HELENA, Mont. (AP) — U.S. Attorney General Jeff Sessions moved Tuesday to expand an Obama administration initiative to allow more tribal authorities access to federal anti-crime databases — an action long sought by tribes from the Metlakatla of Alaska to the Oneida of New York.
The attorney general's announcement was part of a broader package to improve the sometimes-strained relationship between federal authorities and Native America.
Complex historical, cultural and legal relationships between tribes and the U.S. government have complicated that effort in the past.
"Law enforcement in Indian Country faces unique practical and jurisdictional challenges," Sessions said in a statement, "and the Department of Justice is committed to working with them to provide greater access to technology, information and necessary enforcement."
As part of the program, the Justice Department will hold a series of "listening sessions" with tribal leaders and law enforcement officials to better understand the challenges Indian reservations face in addressing crime.
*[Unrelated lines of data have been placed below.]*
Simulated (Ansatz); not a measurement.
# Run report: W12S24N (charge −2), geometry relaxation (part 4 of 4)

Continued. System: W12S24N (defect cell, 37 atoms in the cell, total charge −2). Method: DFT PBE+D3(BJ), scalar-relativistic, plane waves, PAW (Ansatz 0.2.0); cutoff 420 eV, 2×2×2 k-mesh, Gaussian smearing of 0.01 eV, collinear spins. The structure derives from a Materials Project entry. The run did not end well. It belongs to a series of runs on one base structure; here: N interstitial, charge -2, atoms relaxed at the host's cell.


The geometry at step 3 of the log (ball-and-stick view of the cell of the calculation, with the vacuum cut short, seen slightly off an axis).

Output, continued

The department also said it established a working group, comprised of federal officials from 12 agencies, to increase collaboration between U.S. authorities and those in sovereign Indian nations.
The centerpiece of the program is an expansion of an Obama administration program launched in 2015 that gives some tribal nations access to criminal data contained in the National Instant Criminal Background Check System. Nine tribes were already a part of the program that Sessions said in December he would expand to 10 more tribes.
"This cooperation among law enforcement protects all people, not just Native Americans," said John Dossett, general counsel for the National Congress of American Indians.
Tribal governments have long sought to expand access to criminal background information collected by the federal government not only to attack crime but to also help with civil matters such as child custody cases.
While some tribes have access to state criminal information, access to the federal database will allow tribal authorities to more quickly and more deeply access information about people.
Access to federal databases will also soon expand to the Metlakatla Indians of Alaska, Navajo of the Southwest and the Lac Courte Oreilles Band of Lake Superior Cheppewa Indians, among other tribes.
Law enforcement officials on the Fort Peck Indian Reservation in Montana began using the federal databases on Tuesday, giving them access to additional background on individuals, including those who might have crossed state lines.
Ken Trottier, supervising investigator for the reservation, said the new tools will help fight an entrenched problem with meth and other criminal activity spawned by a population boom in the Bakken oil region.
"Suddenly we saw a lot of strange and new faces — people we didn't know. It was just tough to find out anything about them," Trottier said. "This is going to be our way of staying that one step ahead."